As president of the Keller High School Unicef united club, it has been no easy experience leading people in a variety of events. As I imagine, it is no easy task and incredibly daunting to take on an array of duties that we have no prior experience. Being a president and more importantly a leader of an organization where you are the person who makes tough decisions puts a weight on your shoulders that sometimes becomes so heavy. But in the long run, it taught me quality skills that I will also use in my future as well as skills that I apply in my day-to-day life.
Being the president of this new club taught me that I couldn't micromanage everything around me. Before there was this itch under my skin that I couldn't scratch, I needed everything to be perfect, everything needed to be done in the way that I wanted and yet I noticed that I couldn't be everywhere at once. Of all the tasks to do, each one of them had a priority basis and other tasks just never made it to the top. Because in some shape or form some other assignment always came up. It was a learning curve to take a step back and let others lead each division, as a president there will always be something to do with more priority. Having other officers take on tasks they had more experience with allowed us to form a successful leadership team and become efficient with our work. Just taking a step back, extracting myself from the situation, and viewing my actions through a third person allowed me to see through my members, officers, and my teacher sponsor perspective for the club. Having these different viewpoints allowed me to be the most efficient with how I guided my officers and more importantly engaged my members to the best of their interest. Through this experience, I became more open to others and their ideas, more importantly, I was able to listen to all of the amazing ideas my officers gave.
Recently I encountered a problem that looked like it had no solution and no way to overcome, and I felt instead just tore everything down to get rid of the problem. Yet, as a president that is never the solution to anything, and in a solution-less problem, you had to get creative with your actions. At the beginning of the year, my school had an event called Walk Your Schedule where clubs and organizations can showcase their accomplishments and gain members before school started. At that event alone, Keller high school UNICEF had gained over 120 members and at the moment it was surreal. After the intense work, all officers had to put in, this club was created and people were excited to join. I was ecstatic as I went home that day and the joy carried over for the next couple of weeks. 2 months later and after several meetings, we had a steady stream of members coming. Yet, at one meeting out of 120+ members, only 5 had come in total. Taking other extracurriculars and sports into account, it was devastating to see so few members coming. At that point I was furious, members had signed up and yet hadn't put in the effort to come. I wanted to kick out everyone who hasn't shown up from the club and enforce stricter rules.

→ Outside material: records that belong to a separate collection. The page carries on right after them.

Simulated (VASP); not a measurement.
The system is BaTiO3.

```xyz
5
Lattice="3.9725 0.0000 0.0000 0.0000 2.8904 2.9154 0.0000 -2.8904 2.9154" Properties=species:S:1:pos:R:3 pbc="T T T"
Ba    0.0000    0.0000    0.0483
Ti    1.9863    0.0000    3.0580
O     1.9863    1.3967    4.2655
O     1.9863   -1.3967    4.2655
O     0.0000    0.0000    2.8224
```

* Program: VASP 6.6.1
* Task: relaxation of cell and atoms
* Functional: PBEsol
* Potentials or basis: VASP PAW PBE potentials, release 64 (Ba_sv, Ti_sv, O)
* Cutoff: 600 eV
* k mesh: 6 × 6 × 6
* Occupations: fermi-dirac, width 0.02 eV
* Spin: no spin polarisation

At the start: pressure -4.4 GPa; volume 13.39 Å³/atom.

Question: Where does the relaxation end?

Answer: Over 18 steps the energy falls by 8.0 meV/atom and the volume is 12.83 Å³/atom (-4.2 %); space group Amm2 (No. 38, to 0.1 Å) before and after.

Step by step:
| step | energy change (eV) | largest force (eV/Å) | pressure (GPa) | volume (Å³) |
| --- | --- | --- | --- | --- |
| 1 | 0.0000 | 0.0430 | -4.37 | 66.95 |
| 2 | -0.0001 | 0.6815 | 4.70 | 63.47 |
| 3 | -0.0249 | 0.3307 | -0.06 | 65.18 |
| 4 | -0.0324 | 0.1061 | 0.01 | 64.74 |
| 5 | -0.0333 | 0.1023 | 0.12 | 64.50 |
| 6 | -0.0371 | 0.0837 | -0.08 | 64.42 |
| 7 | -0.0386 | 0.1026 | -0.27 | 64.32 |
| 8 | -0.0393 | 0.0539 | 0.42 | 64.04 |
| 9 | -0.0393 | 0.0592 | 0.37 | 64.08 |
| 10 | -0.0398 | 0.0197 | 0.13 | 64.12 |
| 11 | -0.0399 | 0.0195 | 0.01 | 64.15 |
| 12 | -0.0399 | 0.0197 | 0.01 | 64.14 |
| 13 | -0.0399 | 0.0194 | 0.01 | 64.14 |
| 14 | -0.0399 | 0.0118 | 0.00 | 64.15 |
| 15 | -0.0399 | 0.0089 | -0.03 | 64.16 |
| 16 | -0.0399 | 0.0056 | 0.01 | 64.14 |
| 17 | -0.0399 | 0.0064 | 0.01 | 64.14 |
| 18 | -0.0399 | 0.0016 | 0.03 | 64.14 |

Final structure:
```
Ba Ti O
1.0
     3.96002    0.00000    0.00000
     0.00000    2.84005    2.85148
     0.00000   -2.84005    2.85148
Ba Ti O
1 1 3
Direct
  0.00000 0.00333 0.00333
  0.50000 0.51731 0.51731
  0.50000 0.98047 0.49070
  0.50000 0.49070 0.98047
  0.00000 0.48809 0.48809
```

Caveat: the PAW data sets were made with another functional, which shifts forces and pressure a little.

However, I had gotten advice from someone who had experienced this situation. He gave me a great analogy, stating that "it's easier to break glass than to build it, the club members are similar because you have put in more work into gathering them than you ever will removing them". This was my guiding factor as I mulled over how to overcome this minor obstacle. I later learned that over half of the members weren't aware meetings were happening. It wasn't their fault at all, it hit me that our marketing was lacking if people didn't know. We had the burden of ensuring people were aware. This put a spotlight on the minor details we could change to elevate our member's attendance and their experience. Our members are the foundation of our club and without them, we are nothing and no one, understanding them and their concerns, and implementing those solutions into our future events, sets up our success.
In the club, through fundraisers, we had to raise funds that could be spent throughout the year. We need marketing and campaigns to rouse students' attention, a product that people are willing to buy, and a financial system that makes buying the product as easy as possible. Navigating through these events with my officers and closest friends has brought me to uncomfortable situations in which I have used the help of others to succeed. Learning from my experiences and thoughts to my dear reader, I hope that as you read these stories about my experience, you gain clarity on what to look out for as you lead whatever project you have brewing. Whether that is leading a club, creating your own business or nonprofit, or starting a project you're passionate about. I hope this article gives you a sense of clarity about some obstacles thrown your way as you begin your journey.